Is Chain-of-Thought Really Not Explainability? Chain-of-Thought Can Be Faithful without Hint Verbalization
Researchers challenge recent claims that Chain-of-Thought (CoT) reasoning in language models is unfaithful when it omits prompt-injected hints. The study argues the Biasing Features metric conflates incompleteness with unfaithfulness, and demonstrates through multiple evaluation approaches that non-verbalized hints can still causally influence predictions, suggesting token constraints rather than model deception explain missing hint mentions.

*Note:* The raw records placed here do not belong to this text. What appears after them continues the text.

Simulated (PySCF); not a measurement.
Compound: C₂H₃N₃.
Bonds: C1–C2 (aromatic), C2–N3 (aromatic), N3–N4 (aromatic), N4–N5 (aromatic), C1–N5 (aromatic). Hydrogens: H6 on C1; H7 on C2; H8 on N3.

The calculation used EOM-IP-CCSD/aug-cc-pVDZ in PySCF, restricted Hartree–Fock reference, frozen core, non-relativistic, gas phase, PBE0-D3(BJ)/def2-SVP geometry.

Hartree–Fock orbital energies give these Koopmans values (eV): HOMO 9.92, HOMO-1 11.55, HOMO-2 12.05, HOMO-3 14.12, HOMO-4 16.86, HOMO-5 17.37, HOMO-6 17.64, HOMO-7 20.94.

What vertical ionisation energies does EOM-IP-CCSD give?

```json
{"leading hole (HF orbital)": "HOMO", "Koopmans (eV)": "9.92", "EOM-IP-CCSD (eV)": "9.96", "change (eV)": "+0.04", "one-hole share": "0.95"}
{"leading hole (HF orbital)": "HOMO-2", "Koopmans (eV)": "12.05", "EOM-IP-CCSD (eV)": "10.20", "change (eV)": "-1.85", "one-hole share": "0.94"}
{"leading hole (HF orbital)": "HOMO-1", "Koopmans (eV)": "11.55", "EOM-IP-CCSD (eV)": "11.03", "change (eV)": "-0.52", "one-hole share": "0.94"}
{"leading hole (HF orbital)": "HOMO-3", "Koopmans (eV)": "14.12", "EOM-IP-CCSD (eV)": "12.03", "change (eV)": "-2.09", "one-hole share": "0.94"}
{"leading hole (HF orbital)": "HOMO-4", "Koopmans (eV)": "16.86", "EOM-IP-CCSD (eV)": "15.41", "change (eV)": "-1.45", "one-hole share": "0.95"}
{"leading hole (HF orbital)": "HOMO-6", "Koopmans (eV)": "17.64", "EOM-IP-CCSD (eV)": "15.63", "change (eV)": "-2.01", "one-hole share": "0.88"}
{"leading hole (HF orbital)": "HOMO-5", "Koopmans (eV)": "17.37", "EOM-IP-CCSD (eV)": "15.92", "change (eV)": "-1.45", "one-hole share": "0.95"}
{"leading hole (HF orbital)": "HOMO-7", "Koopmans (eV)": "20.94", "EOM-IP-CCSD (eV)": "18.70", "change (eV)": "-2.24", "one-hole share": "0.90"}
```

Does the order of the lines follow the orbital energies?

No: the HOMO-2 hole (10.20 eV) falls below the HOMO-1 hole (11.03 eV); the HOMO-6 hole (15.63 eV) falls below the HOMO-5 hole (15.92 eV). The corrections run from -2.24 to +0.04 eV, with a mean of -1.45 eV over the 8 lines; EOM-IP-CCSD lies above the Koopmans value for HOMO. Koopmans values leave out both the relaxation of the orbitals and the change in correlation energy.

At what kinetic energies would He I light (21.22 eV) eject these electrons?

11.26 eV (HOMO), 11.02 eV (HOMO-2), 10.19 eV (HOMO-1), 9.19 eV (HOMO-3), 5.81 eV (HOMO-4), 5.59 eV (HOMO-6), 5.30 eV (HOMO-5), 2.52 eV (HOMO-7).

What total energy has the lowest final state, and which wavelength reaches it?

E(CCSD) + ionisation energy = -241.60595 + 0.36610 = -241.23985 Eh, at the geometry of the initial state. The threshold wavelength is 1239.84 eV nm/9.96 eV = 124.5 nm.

This research addresses a fundamental debate in AI interpretability: whether language models truly explain their reasoning or merely produce plausible-sounding narratives. The Biasing Features metric previously labeled CoTs as unfaithful when they failed to mention hints that influenced outputs, but this work reveals the metric adopts an overly literal interpretation of faithfulness. The distinction between incompleteness and unfaithfulness matters significantly because lossy compression from distributed transformer computations into linear language inherently loses information.
The findings emerge from evaluating instruct-tuned and reasoning models on multi-hop tasks, where over 50% of CoTs flagged as unfaithful by prior metrics pass alternative faithfulness measures. Crucially, the team introduced a faithful@k metric showing that larger inference-time budgets dramatically increase hint verbalization, reaching 90% in some cases. This suggests token constraints, not model deception, drive apparent unfaithfulness. Through Causal Mediation Analysis, researchers demonstrate that even non-verbalized hints causally mediate prediction changes, confirming their influence persists in model computations without explicit mention.
For AI development and deployment, this research broadens how interpretability should be evaluated. Relying solely on hint-based metrics risks drawing incorrect conclusions about model trustworthiness and reasoning fidelity. The work advocates for a more sophisticated toolkit incorporating causal analysis and corruption-based approaches alongside surface-level mention tracking. This has practical implications for building transparent AI systems where interpretability evaluations must account for the fundamental gap between distributed computation and sequential language, preventing false conclusions about model behavior and enabling more accurate assessments of whether systems genuinely reason faithfully.
- →Absence of hint verbalization in Chain-of-Thought outputs does not necessarily indicate unfaithfulness or deception.
- →Larger inference-time budgets increase hint verbalization up to 90%, suggesting token limits drive apparent unfaithfulness rather than model architecture flaws.
- →Over 50% of CoTs flagged as unfaithful by Biasing Features metric pass alternative faithfulness evaluations on the same tasks.
- →Causal Mediation Analysis reveals non-verbalized hints still causally influence predictions through model computations.
- →Comprehensive interpretability assessment requires multiple evaluation methods beyond surface-level hint detection, including causal and corruption-based metrics.